It was an effort to expand on the coalition, which had proven so successful in winning the hearts and minds of those previously drawn to the civil rights movement. But, like others who've risen to great heights of leadership on oratory or sheer will, King unwittingly allowed himself to become more insulated from what was going on around him.

Smiley's book deftly portrays King as a man on a treadmill. No matter how fast he tried to run, everything and everyone in his life was still passing him by, and he couldn't understand why. He was the same. But, the rest the nation, which he once briefly held in the palm of his hand, had moved on in fractious directions, including his own previous inner circle at the Southern Christian Leadership Conference (SCLC).

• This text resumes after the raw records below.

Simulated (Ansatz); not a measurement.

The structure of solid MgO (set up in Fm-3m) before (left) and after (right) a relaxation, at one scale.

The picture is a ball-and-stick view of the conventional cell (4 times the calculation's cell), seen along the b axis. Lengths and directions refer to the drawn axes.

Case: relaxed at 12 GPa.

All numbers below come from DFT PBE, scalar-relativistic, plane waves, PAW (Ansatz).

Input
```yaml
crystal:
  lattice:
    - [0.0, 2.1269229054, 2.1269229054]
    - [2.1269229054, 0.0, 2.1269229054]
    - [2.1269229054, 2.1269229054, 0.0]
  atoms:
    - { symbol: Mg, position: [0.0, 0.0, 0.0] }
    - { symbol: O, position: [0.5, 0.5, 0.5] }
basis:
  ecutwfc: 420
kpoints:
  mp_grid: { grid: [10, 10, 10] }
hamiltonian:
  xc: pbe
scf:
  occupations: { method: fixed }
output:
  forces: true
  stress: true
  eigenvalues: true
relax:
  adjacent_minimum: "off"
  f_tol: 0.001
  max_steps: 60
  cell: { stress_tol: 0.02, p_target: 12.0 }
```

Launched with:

In Smiley's book, one of King's greatest disconnects was with women, and most importantly, his wife, the long-suffering Coretta Scott King. When they first met when both were in their early 20s, King openly admired her not just for her stunning beauty, but also because she became the most strident and unflinching supporter of his nonviolent strategy. Once they started having children, however, King encouraged her to be more subservient, while at the same time he continued his dalliances with other women. So, entrenched in his chauvinistic attitude, King initially rebuked his colleague James Bevel's suggestion to all male members of the SCLC and other black ministers to tell their wives about their affairs with other women. According to Smiley, King finally did come clean with Mrs. King about one affair, which he told her he put an end to.

I also was drawn to the turbulent final month of King's life, when it came to how the 1968 Memphis Sanitation Workers Strike had become a cause celebre' with him despite warnings from his SCLC inner circle, including apparently Jesse Jackson, that the issues in Memphis were "small potatoes" and not worth getting involved in. But, coming in a year in which he'd been booed off stages, and he was jeered and ridiculed as out of touch with his own people, the reception King received in coming to Memphis was reinvigorating. Memphis had become to him the potential springboard for his still not fleshed out idea of having a "Poor People's March on Washington." He viewed it as a golden opportunity to reestablish the nonviolent movement as a viable form of effective protest.

However, as he did through most of that tumultuous final year of his life, King miscalculated, believing the power of his persona alone could bring together divisive factions. The ensuing riot on Beale Street in March of 1968 devastated him enough to seek refuge in a room at the former Rivermont Hotel. King would regroup. His unwavering faith in his mission would allow him to do no less. But, days later, a bullet would be unforgiving.

I applaud Smiley for his determined and compassionate attempt to humanize a man so many authors before have either lionized or demonized. The book provides a lesson, a study in our own mortality. It encourages us to never be so self-assured, so defiant in the face of unwelcomed truth, or so tunnel-visioned about what we believe is right that we ignore the sage counsel of friends and neglect the love and support of family.

For all of us, even the greatest among us, are only mere mortals in the end.